Australia's renewables reality check
Australia's rush to renewables poses significant economic and energy security risks, highlighting the need for a more balanced approach that addresses the limitations of solar and wind.
This is somewhat of a follow up to Friday's post on the energy debate. Basically, I think Australia needs to work towards energy abundance and I don't care how we do it, just that we get there!
In my view, to achieve that goal requires an 'all of the above' energy policy. I also think the Albanese government's current approach is problematic because it's making similar mistakes to those that were made nearly two decades ago.
Back then various state governments, along with the Rudd/Gillard/Rudd federal governments, attempted to pull-forward Australia's renewables uptake with large rooftop solar PV subsidies.
They meant well, and it worked well. Almost too well:
According to a 2015 report by the Grattan Institute:
"Subsidies driven by the federal and state governments have made solar panels affordable for nearly 1.4m households. And, many of these consumers invested in solar panels to make a contribution to addressing climate change as well as to save money. The problem has been that the subsidies have been very high and paid for, not by governments, but by other consumers. There have been benefits in reduced electricity production from big fossil-fuel power stations and reduced greenhouse gases, but the benefits have been outweighed by the costs to the tune of almost $10bn."
The number of households with rooftop solar has since doubled to around 2.8 million, yet none of the problems with rooftop solar – all well known back then – have been addressed:
"Most data suggest that residential solar PV, the major focus of government in Australia, has little impact on reducing residential peak demand because the times of peak demand do not tend to coincide with substantial output from solar panels. A different picture emerges with commercial electricity consumers where demand more closely matches solar PV output."
What the Grattan Institute is describing is the dreaded duck, where solar pumps most of the electricity it generates into the network precisely when it needs it the least, then fades away right as the peak period approaches:
It's also inequitable. The subsidies that flow to the relatively well-off households with rooftop solar are paid by households that do not have solar, because "network businesses are allowed to recover the costs of these subsidies from their customer base, [so] subsidies paid to one group of consumers must be funded by another".

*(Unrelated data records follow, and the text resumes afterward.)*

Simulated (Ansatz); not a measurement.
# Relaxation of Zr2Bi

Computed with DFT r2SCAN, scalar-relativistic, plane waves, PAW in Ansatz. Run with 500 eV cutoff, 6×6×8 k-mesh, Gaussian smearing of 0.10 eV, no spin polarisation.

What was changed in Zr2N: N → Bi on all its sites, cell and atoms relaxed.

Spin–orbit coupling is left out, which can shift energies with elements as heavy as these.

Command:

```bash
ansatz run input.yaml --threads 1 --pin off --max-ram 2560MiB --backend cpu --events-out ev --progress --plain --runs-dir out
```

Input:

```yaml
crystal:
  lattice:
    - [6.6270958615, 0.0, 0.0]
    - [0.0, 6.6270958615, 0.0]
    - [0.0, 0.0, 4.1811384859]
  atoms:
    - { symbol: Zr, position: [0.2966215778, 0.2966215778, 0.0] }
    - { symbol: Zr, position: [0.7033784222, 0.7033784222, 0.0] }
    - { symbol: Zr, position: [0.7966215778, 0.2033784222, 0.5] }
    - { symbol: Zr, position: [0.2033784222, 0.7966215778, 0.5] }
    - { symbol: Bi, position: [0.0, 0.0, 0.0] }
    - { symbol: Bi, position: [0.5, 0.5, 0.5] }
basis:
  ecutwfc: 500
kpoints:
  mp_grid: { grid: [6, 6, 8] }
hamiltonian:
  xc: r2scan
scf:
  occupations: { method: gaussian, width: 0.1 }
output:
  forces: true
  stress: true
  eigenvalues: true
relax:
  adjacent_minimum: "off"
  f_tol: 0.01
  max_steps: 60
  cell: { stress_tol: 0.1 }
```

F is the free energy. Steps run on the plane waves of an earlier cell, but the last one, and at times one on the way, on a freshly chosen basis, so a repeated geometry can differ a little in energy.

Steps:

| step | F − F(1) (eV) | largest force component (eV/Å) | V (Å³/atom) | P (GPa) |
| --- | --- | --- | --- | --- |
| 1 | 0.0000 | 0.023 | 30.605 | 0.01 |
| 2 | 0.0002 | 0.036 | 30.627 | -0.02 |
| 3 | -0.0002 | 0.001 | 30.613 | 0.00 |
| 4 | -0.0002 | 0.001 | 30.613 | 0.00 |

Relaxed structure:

Solar power is basically free once it's installed, but the electricity network is about a lot more than just the cost of generation. Households with solar PV require just as much network infrastructure as any other household, because while solar stops generating at about 6:30pm, peak demand is around 7:00pm. And rising network costs were the key driver of the run-up of prices between 2007 and 2013, due to aging infrastructure, the rapid solar roll-out, and some state governments opportunistically gouging households as a means "to fund government services instead of either increasing other taxes or cutting services".
I've plotted electricity prices alongside food prices in the following chart, because while there have been a dozen or so supermarket inquires launched in just the past year, far less political energy has been spent asking the tough questions about the nation's electricity prices (with the caveat that food makes up a significantly larger portion of a contemporary household's spending than electricity):
Solving the duck
State governments could have at least partially resolved the problems created by the rapid rise of solar PV by having prices reflect the relative scarcity of power but, well... we all know what politicians think about prices, let alone owning up to past mistakes.